AI agents are often surprisingly good at generating straightforward, concise solutions when properly directed. They can act like that rare consultant who actually answers the question you asked rather than the one they wanted you to ask. The goal remains avoiding over-engineering and building only what’s required for the current iteration — not what might possibly be needed if the business suddenly decides to pivot into cryptocurrency mining.
Continuous Improvement
The XP practice of refactoring has always been about continuous improvement, the gentle art of making code less embarrassing without changing what it actually does. With AI, this practice gets amplified.
An AI agent can act as a tireless refactoring engine, continuously suggesting small improvements to the codebase with the persistence of a junior developer who’s just discovered design patterns. This frees the human to focus on higher-level architectural challenges rather than getting bogged down in the sort of boilerplate code that makes experienced developers question their life choices.

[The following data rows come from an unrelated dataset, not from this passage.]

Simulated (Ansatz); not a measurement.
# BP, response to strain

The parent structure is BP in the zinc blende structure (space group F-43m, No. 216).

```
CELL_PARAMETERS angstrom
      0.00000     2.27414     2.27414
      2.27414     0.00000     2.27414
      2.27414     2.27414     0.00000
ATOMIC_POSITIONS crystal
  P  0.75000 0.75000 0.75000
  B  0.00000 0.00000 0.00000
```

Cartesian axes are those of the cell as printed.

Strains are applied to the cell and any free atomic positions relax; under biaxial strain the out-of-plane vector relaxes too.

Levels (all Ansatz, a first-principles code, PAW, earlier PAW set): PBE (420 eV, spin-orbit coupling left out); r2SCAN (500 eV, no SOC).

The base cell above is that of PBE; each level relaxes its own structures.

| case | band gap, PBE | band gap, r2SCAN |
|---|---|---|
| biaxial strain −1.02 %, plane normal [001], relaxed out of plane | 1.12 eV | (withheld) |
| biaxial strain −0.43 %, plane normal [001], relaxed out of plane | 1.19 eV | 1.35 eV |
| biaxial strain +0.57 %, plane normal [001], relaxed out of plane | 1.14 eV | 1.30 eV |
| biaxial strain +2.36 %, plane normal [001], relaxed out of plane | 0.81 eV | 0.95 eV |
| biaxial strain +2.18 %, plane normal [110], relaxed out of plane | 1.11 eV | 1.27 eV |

The human validates proposed refactoring to ensure it aligns with the system’s overall architecture and doesn’t accidentally introduce that special brand of cleverness that makes future maintainers curse your name. It’s a symbiotic relationship: the AI tirelessly fiddles with the small stuff whilst the human keeps an eye on the bigger picture.
Teamwork
XP’s focus on teamwork hasn’t been made redundant by AI; it’s been clarified. The “pair” is now a human and an enthusiastic assistant that never needs coffee breaks, never complains about your code or coding ability, and hasn’t yet learned to passive-aggressively update JIRA tickets.
It’s rather like working with an intern who’s read every programming book ever written but still needs supervision when using scissors. The AI doesn’t attend stand-ups, doesn’t argue about story points, and hasn’t yet learned to explain why a two-point story became a five-day odyssey through dependency hell. Give it time — someone’s probably working on that feature.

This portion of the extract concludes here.